I propose to take Questions Nos. 57, 82 and 87 together.
The main State development agencies under my Department helped companies create more than 21,700 permanent full-time jobs during 2003, and more than 26,500 jobs in 2002, displaying both the resilience of our enterprise society and the efforts that these agencies have made to counteract the force of decelerating global growth. Nevertheless, we are not immune to the impact of world business events and 33,900 and 28,800 jobs were lost among the agencies' client base in 2002 and 2003, respectively.
Last year's reduction in job losses suggests the worst of the job attrition may be over. Employment among clients of the State development agencies, however, is just a part of the job creation picture. The latest data from the Central Statistics Office's quarterly national household survey shows that employment growth across the whole economy has continued, with an increase from 1,745,000 in the December 2001 to February 2002 quarter, to 1,820,800 in the June to August quarter of 2003, an increase of more than 75,000 jobs.
There are indications that economic prospects are now improving and our propensity to capitalise on trends in global growth is likely to again stimulate business expansion and real employment growth. While it is not possible to predict any rate of employment growth in the year ahead, the economic development agencies are cautiously optimistic that employment among their clients will start to expand again. This is based on contacts they have with their clients and indications of a recovery in growth in the global economy. Recent media reports about jobs advertisements in national newspapers suggest there has been a significant rise in the number of manufacturing jobs on offer, as well as a noticeable increase in the general number of jobs being advertised. It is too early to say whether this trend will last but it does point to a more positive employment environment than for some time.
In the meantime, the Government and the economic development agencies are undertaking a number of co-ordinated strategies to sustain and promote employment growth. We must capitalise on the potential that research and development, new process and product innovation and more complex services activity offers to expand higher quality and more sustainable higher paid employment. We are already making progress in this area. Forfás survey data on productivity and wage growth provides strong evidence of higher quality jobs in clients of the development agencies under my Department. This stems from an increasing focus on more skilled and knowledge intensive activities. According to the data, agency assisted firms enjoyed productivity growth of 4-5% in the period 2000-02, twice the estimated European Union performance over the same period.

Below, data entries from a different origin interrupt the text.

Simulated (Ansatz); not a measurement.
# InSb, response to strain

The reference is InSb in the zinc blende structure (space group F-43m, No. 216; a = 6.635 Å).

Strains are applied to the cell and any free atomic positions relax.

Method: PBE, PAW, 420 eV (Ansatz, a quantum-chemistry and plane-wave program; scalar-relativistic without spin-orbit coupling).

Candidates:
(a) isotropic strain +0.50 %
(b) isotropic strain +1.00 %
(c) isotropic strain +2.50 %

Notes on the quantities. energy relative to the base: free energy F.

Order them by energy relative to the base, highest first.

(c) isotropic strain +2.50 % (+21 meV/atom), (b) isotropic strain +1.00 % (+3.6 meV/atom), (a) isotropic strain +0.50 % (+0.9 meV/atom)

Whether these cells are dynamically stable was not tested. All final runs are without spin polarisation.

Enterprise policy is being actively refocused towards creating the conditions that will make possible a sustained shift to higher skill, knowledge intensive activities in which Ireland can be a significant player and can build truly distinctive competencies. In order to sustain the transition to a more dynamic, enterprising and productive economy, it is necessary to put in place consistent policies in the areas of infrastructure, education, entrepreneurship, research and innovation, all factors required to drive the development of higher skilled, knowledge intensive activities which will be the launch pad for the future growth of enterprise in Ireland.
These issues will be addressed by the enterprise strategy group, which I have charged with developing an enterprise policy blueprint to manage the challenges of changing global and domestic economic environments. I have asked the group to recommend and prioritise new strategies and policies to ensure that the prosperity we enjoyed in the last decade will continue into the future. The group will report to me in a few months.